So Hawaii will have to look for a new way to honor its favorite daughter now that she is the first woman to win an Olympic gold medal in surfing, dominating the competition Tuesday at Tsurigasaki Surfing Beach in Chiba prefecture.

“I can’t wait to come home and celebrate,” said Moore after she draped the gold around her neck during a medal presentation that brought her to tears beneath a face mask in the colors of the American flag.

“It’s quite heavy,” she joked of the medal. “It’s been a crazy couple of days, a little bit of a roller coaster of emotions.”

In the men’s final, Brazil’s Italo Ferreira overcame a broken board on his first wave to beat Japan’s Kanoa Igarashi.

The medal rounds were scheduled to take place Wednesday but with Tropical Storm Nepartak approaching and forecasters calling for fog and flat surf, organizers decided to move the finals up. That turned the final day into a test of fitness as well as skill, with the quarterfinals, semifinals and medal heats all taking place in less than seven hours.

That didn’t seem to bother Moore, who was challenged only once, in her semifinal victory over Japan’s Amuro Tsuzuki. The only time silver medalist Bianca Buitendag of South Africa got near to Moore in the final was when she dropped her board and wrapped the American in a warm and wet congratulatory hug in the shallow surf.

Moore, who came out of the water with her arms raised, was then scooped up by her coaches and carried off the beach holding an American flag aloft as a rainbow peaked out from beneath the foreboding slate-gray skies.

Tsuzuki won the bronze medal, beating American teenager Caroline Marks.

In the men’s competition Ferreira, the 2019 World Surf League champion, scored a near-perfect 9.73 out of 10 in his quarterfinal heat, breaking the Olympic record of 9.00 set by teammate Gabriel Medina in his quarterfinal.

“It's one of the best days of my life for sure,” Ferreira said. “I was busy with training and thinking and dreaming and now I've got the gold medal. The dream came true."

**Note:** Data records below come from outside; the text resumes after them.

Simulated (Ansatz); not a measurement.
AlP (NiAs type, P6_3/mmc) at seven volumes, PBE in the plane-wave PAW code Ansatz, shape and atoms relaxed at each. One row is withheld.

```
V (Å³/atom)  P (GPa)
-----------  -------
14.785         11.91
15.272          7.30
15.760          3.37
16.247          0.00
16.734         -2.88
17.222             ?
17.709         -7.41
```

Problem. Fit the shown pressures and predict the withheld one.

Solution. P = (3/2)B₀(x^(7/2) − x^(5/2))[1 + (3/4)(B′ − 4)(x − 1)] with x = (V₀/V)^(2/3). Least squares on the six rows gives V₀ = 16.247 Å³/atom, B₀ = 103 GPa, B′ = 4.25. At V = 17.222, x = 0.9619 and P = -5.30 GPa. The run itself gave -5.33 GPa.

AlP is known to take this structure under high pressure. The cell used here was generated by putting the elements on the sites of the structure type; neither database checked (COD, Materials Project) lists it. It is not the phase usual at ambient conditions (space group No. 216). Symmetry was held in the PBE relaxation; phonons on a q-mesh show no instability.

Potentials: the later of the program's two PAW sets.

U.S. surfer Carissa Moore rides a wave during the women's surfing competition.
U.S. surfer Carissa Moore rides a wave during the women's surfing competition at the Tokyo Olympics on Tuesday. (Francisco Seco / Associated Press)

Breaking a board on the first wave of the final nearly turned that dream into a nightmare, especially with the surfers struggling to find good waves.

Chiba is known for its relatively calm waters but the surf was choppy Tuesday and the waves often had no shape. As a result, the final rounds were as much about timing and luck as it was about skill.

"That board gives me good speed, the other one is more slow,” he said. “That's what I changed. It's super hard out there, but I knew that there was a lot of opportunities around.

“I started to catch a lot of waves and get scores."

Medina wound up fourth, losing the bronze medal to Australian Owen Wright by two-tenths of a point in the most competitive heat of the final day. Kolohe Andino, the top-finishing male surfer from the U.S., was eliminated in the first quarterfinal heat, losing to Igarashi, the eventual silver medalist.

Since the men’s third-place match was the first final of the inaugural Olympic surfing competition, that made Wright the first surfing medalist in Olympic history.

“I feel like I’m on a cloud,” he said. “This is special. By far the best moment of my career.

“The Olympics is going to be forever cemented in surfing for the future.”

For Wright, the milestone comes at the end of a difficult six-year personal journey that began when he suffered a traumatic brain injury.

"I've been through some bloody battles,” said Wright, 31. “I was struggling to walk. I couldn’t surf. The Olympics being announced, it spurred me on. It changed the attention the sport got.

“After my first heat, I broke down in tears and cried for 10 minutes, because it meant so much to be an Olympian finally. It really was that beacon of light to strive through all those dark times. It was a special moment.”

Being able to provide those special moments is what drove Fernando Aguerre, president of the International Surfing Assn., in his two-decade quest to get surfing added to the Olympic calendar. And even though the competition was shortened a day by weather, Aguerre was pleased with the sport’s Games debut.

“It was the most beautiful surfing day in history,” he said. “We had sand, the waves, a rainbow. We had everything.

“I couldn’t have scripted it better. It exceeded my expectations in every way.”